I used to worry about what people would think of me.
Am I too much? Too goofy? Too loud? Too silly? Too opinionated? Not opinionated enough?
I would replay conversations in my head.
Why did I say that?
Why did I respond that way?
Did they know what I meant?
What if that came off wrong?
I would worry people were mad at me.
Or that they didn’t like me.
It took up so much of my head space.
And the reality is, people probably weren’t thinking of me at all. They weren’t thinking of the things I said. And they surely weren’t mad, unless I actually gave them a reason to be. And in that case, I would probably know it and apologize.
One of the things I love about growing older is the acceptance that comes with age.
Not everyone is going to like me.
I’m not going to be everyone’s cup of tea.
Some people may think I’m too much.
Some people may not want me around.
And that’s okay.
I don’t need to change.
I don’t need to become whatever it is they want me to be.
I don’t need to fit a mold.
I don’t need to replay the conversations and worry about all the things I said or didn’t say.
I just need to keep being who God created me to be.
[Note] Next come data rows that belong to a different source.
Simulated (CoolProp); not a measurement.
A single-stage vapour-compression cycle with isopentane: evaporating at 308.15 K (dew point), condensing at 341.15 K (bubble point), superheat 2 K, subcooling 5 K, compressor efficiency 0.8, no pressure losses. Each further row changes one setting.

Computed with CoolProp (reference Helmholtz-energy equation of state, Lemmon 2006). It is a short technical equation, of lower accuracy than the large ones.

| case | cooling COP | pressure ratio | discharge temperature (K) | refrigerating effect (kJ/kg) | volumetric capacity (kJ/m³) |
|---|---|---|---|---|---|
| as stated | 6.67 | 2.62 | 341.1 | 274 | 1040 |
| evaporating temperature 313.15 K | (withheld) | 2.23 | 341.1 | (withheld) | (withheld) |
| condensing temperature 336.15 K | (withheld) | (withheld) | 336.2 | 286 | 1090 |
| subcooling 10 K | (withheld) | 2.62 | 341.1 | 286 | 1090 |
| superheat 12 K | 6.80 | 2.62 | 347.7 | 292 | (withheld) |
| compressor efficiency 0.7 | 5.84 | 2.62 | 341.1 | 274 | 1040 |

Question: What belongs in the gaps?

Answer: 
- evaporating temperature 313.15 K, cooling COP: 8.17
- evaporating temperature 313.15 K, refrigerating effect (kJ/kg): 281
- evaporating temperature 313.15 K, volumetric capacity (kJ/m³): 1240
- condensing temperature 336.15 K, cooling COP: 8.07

To accept who I am and accept others for who they are.
Not everyone is going to like me.
And that’s okay.
They don’t have to.
And the same goes for you, too.
We all have our own gifts and talents and strengths and weaknesses. We all are constantly growing and changing,
I hope I can continue to grow more into who I am meant to be. To be brave and bold and not worried about what others think. To be myself.